'Intelligent discontent is the mainspring of civilization.' -- Eugene V. Debs

Monday, November 12, 2007

The Great American Novel 

On Friday, as noted here on Saturday, Norman Mailer died. For me, it is an unusual event to acknowledge. Unlike many, I have never read any of Mailer's fiction or non-fiction, although I have been tempted to read The Executioner's Song. As someone who grew up in the 1960s and 1970s, I related to Mailer as a mythic cultural figure beyond flesh and blood. Unlike authors like Kurt Vonnegut, Joseph Heller and Thomas Pynchon, his personality so obscured his body of work, almost like a solar eclipse, that I encountered little, if anything, that motivated me to read any of it.

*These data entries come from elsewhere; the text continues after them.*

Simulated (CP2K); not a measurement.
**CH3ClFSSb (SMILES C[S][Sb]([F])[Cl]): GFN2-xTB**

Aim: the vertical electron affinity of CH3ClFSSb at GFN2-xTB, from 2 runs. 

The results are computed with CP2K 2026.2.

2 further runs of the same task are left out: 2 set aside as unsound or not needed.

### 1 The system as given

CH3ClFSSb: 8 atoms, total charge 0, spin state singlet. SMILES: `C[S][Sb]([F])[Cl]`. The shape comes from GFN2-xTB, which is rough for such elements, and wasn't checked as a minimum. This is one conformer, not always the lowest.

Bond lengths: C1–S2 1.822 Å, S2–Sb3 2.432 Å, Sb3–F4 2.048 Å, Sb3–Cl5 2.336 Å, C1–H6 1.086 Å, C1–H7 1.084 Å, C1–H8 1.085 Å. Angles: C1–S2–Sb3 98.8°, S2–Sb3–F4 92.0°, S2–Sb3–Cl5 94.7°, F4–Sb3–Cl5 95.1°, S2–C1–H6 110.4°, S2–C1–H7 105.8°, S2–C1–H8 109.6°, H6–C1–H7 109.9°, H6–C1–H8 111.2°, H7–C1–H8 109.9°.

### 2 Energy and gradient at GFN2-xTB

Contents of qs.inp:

Two other factors were in play as well. First, my puberty corresponded almost perfectly to a period of Mailer's life where he produced few, if any, large scale works of significance, If one accepts that the time between Armies of the Night and The Executioner's Song, basically 1967 through 1979, constituted a period in which Mailer published provocations and articles for magazines, then this corresponded almost perfectly to my attainment of adulthood, and the time in which I was beginning to undertake elemental cultural explorations. Mailer was, in a sense, missing in action.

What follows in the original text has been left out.